Indonesia eyes fuel subsidy cut delay, to let rupiah rise

Indonesia said on Thursday it is considering delaying a plan to limit the use of cheap subsidised fuels to next year as it seeks to avoid surging oil prices adding to inflation, despite a potential cost of over $600 million to the state budget. 

Chief economics minister Hatta Rajasa said the government has no plans to hike subsidised fuel prices, a move that would boost inflation and likely to lead to protests. Vietnam on Thursday hiked gasoline and diesel prices by up to 24 percent. 

Instead, Indonesia's central bank will let the rupiah currency strengthen to curb imported inflation, deputy governor Hartadi A. Sarwono said, as it is concerned about high oil prices following turmoil in the Middle East. 

Indonesia's government had aimed to stop private cars in the capital Jakarta from using cheap subsidised fuel from end-March, before rolling the pan out across the country, but may delay the start, said Rajasa. 

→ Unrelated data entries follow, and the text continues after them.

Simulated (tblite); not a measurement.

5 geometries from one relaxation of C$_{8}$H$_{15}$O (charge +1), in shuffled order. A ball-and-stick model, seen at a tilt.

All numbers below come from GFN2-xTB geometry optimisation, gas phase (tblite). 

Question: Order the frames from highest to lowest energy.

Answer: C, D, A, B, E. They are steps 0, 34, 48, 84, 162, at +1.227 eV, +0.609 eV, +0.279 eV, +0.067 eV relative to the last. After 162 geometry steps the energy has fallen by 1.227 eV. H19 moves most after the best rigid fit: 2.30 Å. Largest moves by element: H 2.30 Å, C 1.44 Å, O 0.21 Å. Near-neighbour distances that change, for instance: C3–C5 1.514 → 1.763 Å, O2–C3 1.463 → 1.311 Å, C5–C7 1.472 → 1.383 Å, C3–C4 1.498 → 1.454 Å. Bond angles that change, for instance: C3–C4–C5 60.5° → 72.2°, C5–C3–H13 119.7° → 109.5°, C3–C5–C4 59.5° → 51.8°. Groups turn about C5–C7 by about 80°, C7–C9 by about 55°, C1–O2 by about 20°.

"The financial consequences would be to add 3-6 trillion rupiah of additional subsidies for one year," said finance minister Agus Martowardojo.

The comments come as London oil prices surged over $6 to $117 a barrel, and ahead of Indonesia's February's inflation data next Tuesday. 

Some analysts see higher-than-expected inflation leading Bank Indonesia to hike rates by another 25 basis points when meeting on March 4 in an effort to stem price pressures, after January inflation reached a 21-month-high of 7 percent. 

"We are concerned over imported inflation both from oil and food prices. We keep monitoring rising oil prices," Bank Indonesia's Sarwono told reporters. 

Sarwono said Indonesia's foreign exchange reserves had reached a record $97 billion, a level nearly double two years ago and that gives the central bank more ammunition to intervene in the currency market. 

Bank Indonesia hiked rates by 150 basis points in 2008 to counter growing inflation after the government was forced to hike subsidised fuel prices by almost 30 percent on average because of record oil prices. 

Indonesia is the country in Southeast Asia that is the most exposed to a sharp rise in oil prices and policymakers will face a dilemma as tightening rates may slow growth, CIMB said in a report on Thursday. 

"Some central banks are willing to tolerate a stronger currency as part of their efforts to bring inflation under control," said CIMB's Lee Heng Guie. 

The rupiah has gained 1.5 percent this year, adding to near 5 percent gains last year.
The former OPEC oil producer is forced to import gasoline and diesel from the regional market since its ageing refineries do not produce enough fuel, but still maintains subsidised fuel. 

Analysts say the government needs to use the money spent on subsidies to instead improve infrastructure, which would help draw further foreign direct investment and improve the chances of getting a coveted investment grade sovereign rating. 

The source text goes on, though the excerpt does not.